Pick 3 cars. Only 3 cars...

One for…well, anyone who drives really. I’m an eccentric billionaire and want to conduct an experiment.

I will purchase any 3 road legal cars (or bikes, I’m not a heartless monster) for you to drive, absolutely no strings attached. Well, almost no strings - the catch is that you’re not allowed to drive any other car ever again besides the ones which you pick. If you do I’ll launch an orbital EMP strike…to knock out the car’s electrics so it won’t start. Bwa ha ha! You’re also not allowed sell any of them off or rent them out to pay for a chauffeur; you’ll make no material gain other than the cars themselves.

I’ll sort out mundane stuff like insurance/tax costs and storage for your new garage. All you need to do is add fuel. If you stupidly write it off I’ll replace it with the exact same make and model.

Which cars do you choose? Or do you tell me to sod off?

Citroen 2CV. Damn, I loved that weird little car.

Don’t really care about the other two - so something tiny and absurdly economical, and something comfortable yet utilitarian, capable of towing.

Do I get a new car every ten years, or am I stuck with a broken down piece of junk eventually?

2012 Nissan Pathfinder

2022 Nissan Pathfinder

2032 Nissan Pathfinder

That should do us quite nicely. Thanks.

There ya go. I really like my '06. But I’m really bummed about the new design for 2013. Won’t be on the Frontier truck frame anymore. Looks like it’s going uni-body.

Are we assuming you’ll pay maintenace, whatever it takes, indefinitely, or is the lifetime/repairability of the car a factor here?

If repairability isn’t a big concern, mine are:

Ferrari 458 - Ferrari Red
BMW 750Li - Black
2012 Range Rover

The Ferrari the fun driving, or arriving at showy places. The BMW for when I don’t want to be quite as austentatious, or if I’m taking a trip where comfort is the top priority.

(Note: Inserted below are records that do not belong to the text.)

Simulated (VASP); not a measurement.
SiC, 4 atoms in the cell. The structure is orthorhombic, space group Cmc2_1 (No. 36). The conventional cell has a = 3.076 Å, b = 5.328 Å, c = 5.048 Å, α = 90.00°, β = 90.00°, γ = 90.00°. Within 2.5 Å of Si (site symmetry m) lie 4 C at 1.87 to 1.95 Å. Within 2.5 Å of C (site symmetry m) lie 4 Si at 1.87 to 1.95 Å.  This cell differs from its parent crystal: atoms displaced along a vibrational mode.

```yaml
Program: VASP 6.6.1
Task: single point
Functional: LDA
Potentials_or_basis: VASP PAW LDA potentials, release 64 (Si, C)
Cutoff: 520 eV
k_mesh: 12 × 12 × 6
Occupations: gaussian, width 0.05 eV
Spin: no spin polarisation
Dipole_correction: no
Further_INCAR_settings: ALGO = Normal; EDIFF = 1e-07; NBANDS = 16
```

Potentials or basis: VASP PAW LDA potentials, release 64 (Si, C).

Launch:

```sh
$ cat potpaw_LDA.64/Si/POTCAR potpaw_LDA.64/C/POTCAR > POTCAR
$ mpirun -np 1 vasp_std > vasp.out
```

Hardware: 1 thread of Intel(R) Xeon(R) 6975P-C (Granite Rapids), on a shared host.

For the last one, I figured I might as well get something that can move a lot of people or property, but I don’t know much about high end SUVs except that the high end Land Rovers are pretty luxurious while still being able to do their job.

Top of the line Honda Odyssey, because I need to cart my children around. It will get destroyed but I’ll write it off every 5 years and make you buy me one that isn’t covered in milk and feces. By the time my youngest is 18 I’ll just park it in the corner of the garage and never touch it again, unless I need to haul some plywood.

1999 Acura NSX - Alex Zanardi edition. It’s the newest, most comfortable NSX I can get that still has some balls and isn’t right-hand drive. This will satisfy my sports car/supercar necessities while still being somewhat reasonable to maintain, cost-wise.

BMW E61 M5 Touring, somehow made legal for North America, with a 6 speed manual. This is the hardest one, because I’m going to be driving it most often for the next 50 years or so, and I’m probably going to ultimately get sick of whatever I get. But this is probably the best bet for a multi-purpose daily driver that will stand the test of time.

'89 Toyota 4Runner (please replace the head gasket first)
A “small” RV of some sort–maybe a 2012 Serenity Class B
A new Mini Cooper

Unfortunately the offer is limited to the here and now. Production standards really slip after the cyborg apocalypse of 2029 anyway.

The car will be kept in tip-top shape by my own mechanics and valets while its in storage, unless you wish otherwise. If you smash it up I’ll just replace it - I’m lumping maintenance in along with other ‘mundane costs’ like insurance and tax (again, the car has to be road legal - if you take the piss and smash it up on purpose then the law might want a word with you). The only cost you will incur is fuelling it.

As much as my wife would kill me, I think I’d have to be in the sod off camp. As a compulsive buyer of jalopies, I don’t think I have the willpower to maintain your forced automotive monogamy (trinogamy?). At least not when there’s two U-sell-it lots on the way to work and free Autotraders at every restaurant and gas station in town. The pictures in those are very suggestive, you know.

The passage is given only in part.